Posted Sunday, February 14th, 2021 by Barry

Sugar and Spike (1956) 39

Happy Valentine’s Day.

Another year, another visit from Cupid. At least there better be cupid in the picture if there’s a significant other.

Valentine’s Day, aka Saint Valentine’s Day or Feast of Saint Valentine, as defined by Wikipedia, originated as a Western Christian feast day honoring one or two early Christian martyrs named Saint Valentine. It is recognized worldwide as a romantic and commercial non-holiday.

Sugar and Spike (1956) 39

Sugar and Spike (1956) 39

Paper Valentines became popular in 19th-century England. Despite postage costs, they were even sent via mail. In 1868 Cadbury created what it called Fancy Boxes or chocolates in a decorated, heart-shaped box.

Esther Howland began mass-production of Valentine’s in America about the same time. Currently, around 190 million valentines are sent each year in the United States alone. In 2013 the individual cost of Valentine’s Day per person in America was estimated to be $131.

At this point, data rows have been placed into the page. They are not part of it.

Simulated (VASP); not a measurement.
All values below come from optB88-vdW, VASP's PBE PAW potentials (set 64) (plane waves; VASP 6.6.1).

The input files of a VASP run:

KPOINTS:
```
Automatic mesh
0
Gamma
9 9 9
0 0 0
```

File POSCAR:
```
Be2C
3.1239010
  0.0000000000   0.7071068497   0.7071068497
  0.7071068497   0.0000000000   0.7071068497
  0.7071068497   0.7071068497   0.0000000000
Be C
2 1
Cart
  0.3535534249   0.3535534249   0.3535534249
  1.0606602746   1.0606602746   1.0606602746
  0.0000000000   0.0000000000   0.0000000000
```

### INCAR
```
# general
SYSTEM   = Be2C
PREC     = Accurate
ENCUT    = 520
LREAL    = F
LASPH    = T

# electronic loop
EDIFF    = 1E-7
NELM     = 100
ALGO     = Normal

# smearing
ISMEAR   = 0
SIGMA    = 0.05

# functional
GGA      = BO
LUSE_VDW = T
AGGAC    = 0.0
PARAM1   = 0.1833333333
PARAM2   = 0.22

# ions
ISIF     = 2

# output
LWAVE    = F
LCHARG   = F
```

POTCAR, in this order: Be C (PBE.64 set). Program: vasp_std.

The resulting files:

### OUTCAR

Costs weren’t as extravagant in 1962 when Sugar and Spike were trying to decipher Valentine’s Day in The Big Mail-Box Mystery.

What began as the discovery and misunderstanding of mail, led to a Valentine’s Day lesson. One that neither grasped by stories end.

For the holiday savvy readers, a page of Valentine’s cards in prose follow.

Included in the book are two non-related seasonal stories of snow and activities. The first is Ski-Wheeee that opens the comic. The New Kid closes.

Again, happy Valentine’s Day. We here at Four Color hope it is as magical as the books that ignited this Web site. Spend it with those you love and cherish.